Thinking Out Loud - Consensus Quorum Bootstrapping

Note: You may want to read the the Paxos paper, the Raft paper, the Chubby paper, the Spanner paper, and the F1 SQL layer paper before trying to read this -- it won't make sense unless you're familiar with the concept of multiple consistency domains.

The following is a simple algorithm for bootstrapping a Raft consensus quorum in a multiple consistency domain system (which utilizes a location quorum for discovering relationships between replicas and namespaces). Also, I mention a mistake I made in my initial implementation which led me to this design.

First, let's cover what the goals of bootstrapping a consensus quorum group actually means. For one thing, we need to satisfy (2f+1) for failures. So, for a minimal quorum, we want our bootstrapped group to handle a single failure. We don't need to go higher than a single failure in the bootstrap phase since we can add additional follower replicas later on with proper consistency across a term change. Because of this, the bootstrap process will always be based on creating a group with exactly three nodes (two followers and a single leader).

The first mistake.

Early on in the development an implementation of this, the assumption was made that I should first bootstrap a leader, then tell the leader what followers are attached to it. This ended up being difficult and unwieldy. It is much cleaner to utilize the consensus voting to bootstrap replicas in a follower state so they naturally become leaders through a proper candidacy. This avoids the difficult task of manually configuring state for a replica to directly come into existence as a leader. The current bootstrap process is the result of learning from the mistake of attempting to directly bootstrap a leader.

The current design.

First, we bootstrap an idle follower. The definition of "idle" in this case is the lack of (2f+1) satisfaction as well as an empty remote hook array (outgoing socket state). The only operation an idle follower will perform is to wait on join follower messages or shutdown messages.

The next step is to join an additional follower replica to the idle follower. When this happens, a join response message is sent back to the new idle follower with any replicas that the original idle follower knows about (zero in this case). The original follower also attempts to send a join message response to any known replica hooks (still zero in the case of the original follower). Now, we have two idle followers with knowledge of each other.

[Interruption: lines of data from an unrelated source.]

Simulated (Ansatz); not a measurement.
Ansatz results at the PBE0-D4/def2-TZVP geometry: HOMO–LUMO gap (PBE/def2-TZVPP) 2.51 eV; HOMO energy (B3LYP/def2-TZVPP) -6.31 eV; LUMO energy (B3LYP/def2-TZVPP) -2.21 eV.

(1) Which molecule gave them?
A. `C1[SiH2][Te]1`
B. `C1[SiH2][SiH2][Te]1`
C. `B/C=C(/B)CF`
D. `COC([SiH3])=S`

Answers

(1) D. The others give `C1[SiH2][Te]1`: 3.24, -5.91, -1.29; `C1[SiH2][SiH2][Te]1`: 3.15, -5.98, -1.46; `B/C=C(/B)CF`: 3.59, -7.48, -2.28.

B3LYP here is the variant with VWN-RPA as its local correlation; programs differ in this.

When a third follower joins the initial two idle followers, we can finally satisfy (2f+1::f==1). The third follower will send a join request command (control join). It can send this command to either of the two existing idle followers. When the first or second idle follower receives this message, it will send out a control join response to any hook replicas it already knows about (while avoiding a loop by only sending a message with three replicas one time). Once this happens, each follower will have three known hook replicas. Since this satisfies our requirements for a quorum, the idle followers will then independently know to leave the bootstrap state at this point and begin their election timers. Eventually, one follower will win a candidate term and begin a leader term through the regular consensus failover process.

A finishing touch.

However, we're not done yet. Once a leader is elected, it will check to see if it has knowledge of the namespace it should write into. If the namespace does not exist, the leader will not respond to data messages and will only respond to control bootstrap leader namespace messages. Once the leader is told what namespace it's using, it will wait for the location quorum registration message (data write) to successfully respond before processing client data commands. The exception to this process is the bootstrap of the location quorum leader itself which will simply use the provided bootstrap namespace when it satisfies the criteria of a location quorum namespace pattern.